Investing.com-- Oil prices retreated from the previous session's highs Wednesday amid caution ahead of the latest Federal Reserve policy announcement.
By 08:55 ET (12.55 GMT), the U.S. crude futures traded 1.6% lower at $81.39 a barrel and the Brent Oil Futures contract dropped 1.4% to $86.16 a barrel.
Caution ahead of Fed decision
The crude market has slipped lower Wednesday, weighed by a stronger dollar as investors braced for the U.S. Federal Reserve's interest rate policy announcement later in the day.
While the Fed is widely expected to maintain interest rates at elevated levels, hotter-than-expected U.S. inflation data over the last couple of weeks have raised concerns that central officials could take a more hawkish stance regarding future rate cuts.
This has boosted the U.S. dollar, which traded close to two-week highs earlier Wednesday, making crude more expensive for buyers using other currencies.
Tight global supplies
That said, both contracts remained close to their highest levels since November, having rallied sharply in recent sessions amid growing signs of tighter global supplies, especially after Ukrainian strikes on key Russian fuel refineries shut down production capacity.
Additionally, some members of the Organization of Petroleum Exporting Countries signaled they will reduce production in the coming months, with the cartel also maintaining its current pace of supply cuts until June.
"Supply risks surrounding Russian refined products continue to provide support at a time when the market is set to tighten following the rollover of additional voluntary cuts from OPEC+ into 2Q24," analysts at ING said, in a note.
"This expected tightening is reflected in the forward curve which is trading in deeper backwardation."
On the demand front, U.S. crude demand is expected to increase as major refineries resume production after an extended break. Chinese fuel demand was also seen improving during the Lunar New Year holiday, although the pace of growth in China’s oil imports slowed.
US inventories unexpectedly shrink - API
Data from the American Petroleum Institute, released Tuesday, showed that U.S. crude inventories shrank 1.5 million barrels in the week to March 22, ducking expectations for a small build.

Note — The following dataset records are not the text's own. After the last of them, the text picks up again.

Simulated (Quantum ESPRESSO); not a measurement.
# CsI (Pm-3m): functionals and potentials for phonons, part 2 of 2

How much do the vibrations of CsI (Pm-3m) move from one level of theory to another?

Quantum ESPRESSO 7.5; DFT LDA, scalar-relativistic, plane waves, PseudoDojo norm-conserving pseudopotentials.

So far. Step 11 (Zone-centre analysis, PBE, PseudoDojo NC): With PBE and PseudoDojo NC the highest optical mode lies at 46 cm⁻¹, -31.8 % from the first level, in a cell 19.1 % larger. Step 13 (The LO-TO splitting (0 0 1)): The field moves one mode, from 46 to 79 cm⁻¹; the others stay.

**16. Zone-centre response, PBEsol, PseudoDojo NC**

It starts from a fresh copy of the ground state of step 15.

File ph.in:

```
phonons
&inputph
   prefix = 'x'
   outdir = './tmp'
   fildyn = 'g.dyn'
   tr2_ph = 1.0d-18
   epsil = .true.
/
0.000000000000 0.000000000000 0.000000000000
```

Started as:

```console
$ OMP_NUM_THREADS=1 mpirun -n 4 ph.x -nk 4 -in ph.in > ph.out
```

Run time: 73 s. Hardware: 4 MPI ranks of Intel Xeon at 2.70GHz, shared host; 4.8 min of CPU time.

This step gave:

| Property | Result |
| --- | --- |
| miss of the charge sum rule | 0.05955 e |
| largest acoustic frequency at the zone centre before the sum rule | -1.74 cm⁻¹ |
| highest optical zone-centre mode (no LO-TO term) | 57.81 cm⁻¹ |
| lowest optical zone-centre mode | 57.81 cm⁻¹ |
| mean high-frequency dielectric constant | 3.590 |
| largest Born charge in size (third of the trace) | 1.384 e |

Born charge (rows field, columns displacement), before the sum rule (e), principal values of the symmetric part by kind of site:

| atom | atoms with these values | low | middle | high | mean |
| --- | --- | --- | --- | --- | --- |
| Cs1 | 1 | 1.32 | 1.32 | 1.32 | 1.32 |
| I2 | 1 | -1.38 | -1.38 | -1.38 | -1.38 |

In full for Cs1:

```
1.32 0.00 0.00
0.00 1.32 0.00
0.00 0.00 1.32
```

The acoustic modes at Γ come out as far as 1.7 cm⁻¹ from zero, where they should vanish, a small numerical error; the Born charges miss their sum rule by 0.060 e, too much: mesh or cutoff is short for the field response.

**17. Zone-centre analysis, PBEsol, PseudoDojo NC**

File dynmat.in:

The reading potentially marks a second straight week of draws in U.S. inventories, and comes amid increased refinery activity. A sustained drop in gasoline inventories also pointed to improving fuel demand after a winter lull.
The API data usually heralds a similar reading from official inventory data, which is due later on Wednesday. A sustained decline in U.S. inventories also fed into expectations of tighter global supplies, especially amid rising gas prices in the world’s biggest fuel consumer.